FWD » Core Development » Database

I posted the following in #8667-18:

My concern here about SQL injection is that these text values can be used to create the core text of a dynamic query before QUERY-PREPARE() is called.

This is a general problem that we already have, except this proposed feature extends the exposure out to the Internet instead of user input from the application code.

Consider how our dynamic query support works. The 4GL code builds up some big wad of query text and passes it to QUERY-PREPARE(). Our code ends up in DynamicQueryHelper.parse() which eventually calls our progress.g parser in the dynamic_query_proc entry point.
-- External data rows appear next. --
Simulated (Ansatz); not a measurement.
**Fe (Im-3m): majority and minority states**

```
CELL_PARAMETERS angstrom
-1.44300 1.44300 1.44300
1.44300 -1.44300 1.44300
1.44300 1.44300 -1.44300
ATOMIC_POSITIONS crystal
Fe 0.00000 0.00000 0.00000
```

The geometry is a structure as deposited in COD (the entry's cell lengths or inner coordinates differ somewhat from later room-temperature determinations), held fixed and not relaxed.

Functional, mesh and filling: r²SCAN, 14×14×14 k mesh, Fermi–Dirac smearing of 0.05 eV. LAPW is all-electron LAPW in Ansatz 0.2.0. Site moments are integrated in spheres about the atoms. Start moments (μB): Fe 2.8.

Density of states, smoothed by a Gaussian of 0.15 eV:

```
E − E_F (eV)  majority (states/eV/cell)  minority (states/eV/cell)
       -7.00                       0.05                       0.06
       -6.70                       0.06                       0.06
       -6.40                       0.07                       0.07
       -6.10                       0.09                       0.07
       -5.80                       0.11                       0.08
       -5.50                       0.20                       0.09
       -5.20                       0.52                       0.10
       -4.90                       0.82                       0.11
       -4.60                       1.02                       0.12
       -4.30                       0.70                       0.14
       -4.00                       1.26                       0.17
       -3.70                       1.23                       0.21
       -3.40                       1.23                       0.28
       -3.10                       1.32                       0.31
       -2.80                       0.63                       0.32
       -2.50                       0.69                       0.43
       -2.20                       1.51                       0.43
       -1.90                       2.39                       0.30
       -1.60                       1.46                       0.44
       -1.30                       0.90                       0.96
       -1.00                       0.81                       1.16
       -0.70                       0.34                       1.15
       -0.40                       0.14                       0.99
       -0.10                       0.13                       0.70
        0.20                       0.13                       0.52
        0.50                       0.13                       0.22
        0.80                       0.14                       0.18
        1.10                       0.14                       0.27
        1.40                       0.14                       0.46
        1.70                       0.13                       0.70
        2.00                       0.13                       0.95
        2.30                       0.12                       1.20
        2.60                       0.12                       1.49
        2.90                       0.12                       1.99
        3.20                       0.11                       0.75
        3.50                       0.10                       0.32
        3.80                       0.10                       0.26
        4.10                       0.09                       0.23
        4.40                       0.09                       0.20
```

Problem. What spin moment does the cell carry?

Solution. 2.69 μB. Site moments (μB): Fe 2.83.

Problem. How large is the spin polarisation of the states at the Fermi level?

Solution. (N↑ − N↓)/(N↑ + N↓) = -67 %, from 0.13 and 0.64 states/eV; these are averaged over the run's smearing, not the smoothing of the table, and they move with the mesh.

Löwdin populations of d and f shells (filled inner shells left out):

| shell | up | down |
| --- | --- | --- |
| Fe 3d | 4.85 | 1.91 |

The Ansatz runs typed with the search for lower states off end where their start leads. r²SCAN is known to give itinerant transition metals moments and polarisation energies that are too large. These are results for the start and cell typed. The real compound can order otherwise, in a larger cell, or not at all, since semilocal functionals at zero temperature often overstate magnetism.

Here is a snippet of that parser code:

/** 
 * Top-level program definition (and entry point) of a code block handling a dynamic find/query. It is
 * created so that the resulted tree is the same as for a full {@code external_proc()} call but it does
 * supported only a limited set of statements.
 * Only the following cases/statements are supported:
 *  1. Dynamic find query:
 *        FIND FIRST <buffer> <find-predicate> <lock-type>.
 *  
 *  2. Dynamic query prepare:
 *        [ DEFINE BUFFER <buff-name> FOR [TEMP-TABLE] <table-name>. ]*
 *        OPEN QUERY DynGenQuery <query-predicate>.
 * In the future, if other statements will be supported, they will have to be added to 
 * {@code dynamic_query_stmt}.
 */
dynamic_query_proc:
   { topLevelEntry = true; }
   db:dynamic_query_block { ## = #([BLOCK, "dynamic-block"], db); }
;

/**
 * Processes a set of statements inside a dynamic program. Called only from {@code dynamic_query_proc}.
 */
dynamic_query_block:
   (dynamic_query_stmt)*
;

/**
 * Identifies one of the three known statements to the {@code dynamic_query_proc} and dispatches the call
 * to the appropriate rule. Puts the resulting sub-tree in a {@code STATEMENT} AST node and sets the
 * text accordingly.
 */
dynamic_query_stmt:
     f:find_stmt { ## = #([STATEMENT, "dynamic-find-stmt"], f); } 
   | ddb:dynamic_define_buffer_stmt  { ## = #([STATEMENT, "dynamic-create-buffer"], ddb); } 
   | oq:open_query_stmt  { ## = #([STATEMENT, "dynamic-open-query-stmt"], oq); }
;

Notice that it will match any number of statements. On a positive note, it will only match FIND, OPEN-QUERY and DEFINE BUFFER. So, just as in OE, there is runtime parsing of 4GL code and any unverified input mixed into that code is dangerous. To be clear: in FWD, there is danger here from 4GL keywords and punctuation/syntax. It is also possible that there is some way to drop unverified SQL into this mess and get it all the way through. I need to think more on that to see if I can come up with a vector. But the point here is that there is a real problem and our existing usage of prepared statements does not resolve it.

I would prefer some solution that scans to detect something dangerous. But to be fair, any such solution would likely only address the SQL part (SQL keywords and terminators like ;). I seriously doubt there is any 4GL injection scanning. :( If there was an organization that could write such a thing, it is GCD. But we don't have the time to do that. Even if we had the scanning tech, I am not proposing any kind of escaping here. I would like to just scan and if it fails the scan raise an error or throw a STOP condition or whatever.

This task is to do an evaluation of this potential and to actually try to succeed with a SQL injection "attack". If we can find ways to cause this to occur, then we will want to evaluate ways in which we can harden FWD against this.

We should also test these same approaches in OE to know it compares.